Part 42 Read in a sample SPSS file.

Let’s load a sample SPSS file and work with it. Download the file from here and save it in your data folder in your class GitHub repo.

These data are a random subset of the data used in this paper. This was a study looking at personality traits that distinguish C-level executives from lower-level managers among men and women.

The subset of data here consists of 200 cases, with variables indicating:

  1. The language of assessment (English, Dutch, or French)
  2. Gender
  3. C-level or not
  4. Extraversion level, as well as 4 facet traits (Leading, Communion, Persuasive, Motivating)

Let’s load in the data using the haven package.

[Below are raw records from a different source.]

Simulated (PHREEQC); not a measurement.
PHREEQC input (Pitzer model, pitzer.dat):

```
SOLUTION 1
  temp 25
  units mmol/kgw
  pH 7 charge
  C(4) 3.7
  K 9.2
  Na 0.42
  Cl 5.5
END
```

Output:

(clevel <- haven::read_spss(
  here::here("participation", "data", "clevel.sav")
)
)

Notice that this tibble looks a little different for the language and gender variables than normal. It has labels for the numeric values. This format is what SPSS uses, but it’s not standard for R. Let’s convert those variables, and isClevel as well, to factors:

clevel_cleaned <-
  clevel |> 
  mutate(language = as_factor(language),
         gender = as_factor(gender),
         isClevel = factor(isClevel, 
                           levels = c(0, 1), 
                           labels = c("No", "Yes"))
  )
print(clevel_cleaned)

Notice how the variables are now factors with labels as the entries, instead of the original code numbers.